Performing ETL on what is almost a free format data interface is always ugly and unstable
Approach
- consider column definitions as meta data
- find the meta data, get start and end row of this
- clean up meta data - there are column definitions that don't exist !
- now have column names
- consider rest of rows after last meta data row to be actual data
reshape()
this into an array cols X max possible rows in remaining data
- do post transform validation logic to filter to what appears to be interesting data set
import pandas as pd
with open("data1.txt") as f:
data = f.read()
# pd.read_csv(io.StringIO(data))
dfraw = pd.DataFrame(data.split("\n"))
# find first and last row that contain column meta information
colsi = dfraw.loc[dfraw[0].str.contains("Column")].index
assert len(colsi)==2, "failed to find column labels"
# first stab... based on finding meta information
cols = dfraw.loc[colsi[0]:colsi[1]]
# exclude meta rows that are empty or labeled "Grade"
cols = cols[(cols[0]!="") & (cols[0]!="Grade") & (cols[0]!="(Column Names)--------------------")]
# shift dfraw start row to start of data after column meta data
dfraw = dfraw.loc[colsi[1]+1:].reset_index(drop=True)

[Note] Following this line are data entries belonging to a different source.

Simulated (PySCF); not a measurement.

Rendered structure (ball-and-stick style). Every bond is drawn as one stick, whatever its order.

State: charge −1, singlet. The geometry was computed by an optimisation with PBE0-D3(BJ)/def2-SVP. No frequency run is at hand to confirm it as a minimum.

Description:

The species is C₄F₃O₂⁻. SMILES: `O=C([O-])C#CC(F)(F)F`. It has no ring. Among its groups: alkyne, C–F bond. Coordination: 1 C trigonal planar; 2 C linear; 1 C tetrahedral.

# create dataframe with all remaining rows, truncating so reshape does not fail
# using numpy reshape() to transform sets of rows into columns
df = pd.DataFrame(dfraw.loc[:(len(dfraw)-(len(dfraw)%len(cols)))-1].values.reshape(int(len(dfraw)/len(cols)), len(cols)),
columns=cols[0].values)
# filter to valid "Egg #" and Day0 is defined
df = df[(df["Egg #"].str.match("^[0-9]+[ ]+[A-Z][0-9]")) & (df["Day0"].str.strip()!="")]
print(df.to_string(index=False))
output
Egg # Day0 Maturity IVF/ICSI Day1 Day2 Grade Day 3 Grade- Frag% Day4 Day5 Day6 Day7 Comment Fate Freezing ID (End of Column names)-------------------------
1 A1 (egg #)------------ MII ICSI 2PN/2PB (Day 1)---------- 2BC (Day 2 grade)-------- 6BC (Day 3)----------- 15 (Grade- Frag%)-------- - (Day 4) -------- - (Day 5) -------- - (Day 6) -------- - (Day 7) -------- (Comments) ------- F (Fate) A102519-01EV (Freezing ID)-------------
2 A2 MII ICSI 2PN/2PB 5B 12B 10 - - - - F B102519-01EV
3 A3 MII ICSI 2PN/2PB 5B 8B 10 - - - - ET
4 A4 MII ICSI 2PN/2PB 5B 10A 0 - - - - ET
5 B1 MII ICSI 2PN/2PB 5BC 8BC 10 - - - - F A102519-01EV
6 B2 MI MII/ICSI 2PN/2PB SAME - SAME - - - D